However, he did not forsake his other sports. He kept up his golf – he had a handicap of eight – and in 1937 won the President’s Cup at Scrabo. He was also a member of his local swimming club. But rugby was his first love; he had been a rugby blue at the same time as he represented the university at boxing. Then in April 1937 his international career in rugby began when he was selected to play for Ireland in the final game of the season – the match against Wales. In this, his first international, he played well, and the following season he won two more caps for Ireland. But such a level of commitment came at a price: with him, like many high-achieving males at university, relationships with girls were relegated behind achievement.
But while 1937 was a memorable year for the family, with the third son representing his country, it was overshadowed by death. The oldest son, Tom, died from gunshot wounds. It may have been an accident, or it may have been suicide.

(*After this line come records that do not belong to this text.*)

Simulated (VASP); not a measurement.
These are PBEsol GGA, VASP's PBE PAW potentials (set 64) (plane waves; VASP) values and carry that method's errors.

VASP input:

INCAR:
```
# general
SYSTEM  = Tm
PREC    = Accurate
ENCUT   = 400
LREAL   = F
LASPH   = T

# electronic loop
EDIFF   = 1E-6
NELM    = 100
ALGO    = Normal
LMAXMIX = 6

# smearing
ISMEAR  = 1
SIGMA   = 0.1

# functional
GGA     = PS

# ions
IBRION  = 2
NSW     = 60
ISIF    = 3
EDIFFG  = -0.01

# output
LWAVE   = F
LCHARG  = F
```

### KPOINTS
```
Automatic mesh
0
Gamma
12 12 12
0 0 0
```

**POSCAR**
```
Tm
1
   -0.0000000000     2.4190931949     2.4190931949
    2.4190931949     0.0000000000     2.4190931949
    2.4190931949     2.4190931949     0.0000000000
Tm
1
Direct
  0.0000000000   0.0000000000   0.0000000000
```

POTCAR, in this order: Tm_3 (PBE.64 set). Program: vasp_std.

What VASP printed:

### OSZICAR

In April 1938, Mayne passed his final examinations as a solicitor and graduated from Queen’s University. But before he became a qualified solicitor, his sporting career soared: he was selected to join the British Rugby Touring Team, drawn from the four home countries – England, Scotland, Ireland and Wales – to tour South Africa. The tour lasted over four months, and the conditions were very gruelling. It is a mark of Mayne’s fitness that he played in twenty of the visitors’ twenty-four provincial and test matches. The first test was won by the Springboks, but, according to one South African paper, Mayne ‘was outstanding in a pack which gamely and untiringly stood up to the tremendous task’.3 The press in Newtownards reported that Mayne had been ‘generally voted the best lock forward ever seen in that country’; and after a game between the visitors and the Border XV it was said that he ‘again gave a brilliant display and was described as the most outstanding forward on the field’.4 The visiting team was referred to at one point as ‘the lions’ and in time that title was adopted as the British Lions. Although Mayne was at the peak of his form, by one of those anomalies of the game, he failed to score in the test series. The tour was a great success: the visiting team won the test series against the Springboks and eighteen of their twenty-four games; but they were ambassadors of sport as well, and both on and off the field they were in the limelight. They were made welcome wherever they went; sightseeing trips were arranged to a game reserve and they visited a gold mine.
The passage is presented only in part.